Available in 11 prints and counting, the masks are individually wrapped and sold in packages of two or 10, including an all-natural CleanWell sanitizing wipe with each mask. The hope is that people can always have hygienic masks on hand for their own use or to hand out to others in need. Vitelli envisions the masks as being perfect for travelers, commuters, parents, children, caretakers, students, teachers, germaphobes and more.
Tutem Masks, which are latex-free, low-procedural surgical masks, meet FDA regulations, conform to the user’s face and feature a patented breathing chamber that makes long wear comfortable. A two-pack retails for $8.
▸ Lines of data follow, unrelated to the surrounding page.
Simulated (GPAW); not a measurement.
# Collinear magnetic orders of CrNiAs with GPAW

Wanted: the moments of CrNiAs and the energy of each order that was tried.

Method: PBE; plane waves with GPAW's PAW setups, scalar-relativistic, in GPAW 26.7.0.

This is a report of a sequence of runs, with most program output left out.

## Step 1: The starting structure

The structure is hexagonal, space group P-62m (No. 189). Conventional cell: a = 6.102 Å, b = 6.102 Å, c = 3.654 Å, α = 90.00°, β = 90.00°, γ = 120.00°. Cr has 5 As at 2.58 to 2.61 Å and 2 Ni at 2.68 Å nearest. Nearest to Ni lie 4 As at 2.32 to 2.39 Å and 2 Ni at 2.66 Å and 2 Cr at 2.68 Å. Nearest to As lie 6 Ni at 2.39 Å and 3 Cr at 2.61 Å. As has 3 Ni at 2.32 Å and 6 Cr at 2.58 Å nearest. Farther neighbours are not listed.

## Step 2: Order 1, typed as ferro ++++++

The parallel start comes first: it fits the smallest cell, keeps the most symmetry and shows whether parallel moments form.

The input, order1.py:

So far feedback to Tutem Masks has been “extraordinary,” Vitelli says: “People intuitively understand the need. We have done several trade shows, and people all say, ‘I could have used this on the way over here!’”
Conversations with buyers at these trade shows have sparked tons of great ideas for new patterns—like recent mothers inquiring about baby designs or colleges requesting their school logos. “Midterms and finals can be a daunting time,” Vitelli explains, and schools can use the masks to help stem the spread of illness during these periods.
Vitelli is honored to be giving back to the domestic workforce. All Tutem Masks are made in the United States, in partnership with The Work Activity Center in Salt Lake City.
“I wanted to give work to people who are quite capable of doing the job of assembling and shipping—without automation,” she says. “I am extremely proud that we give support and work to wonderful people.”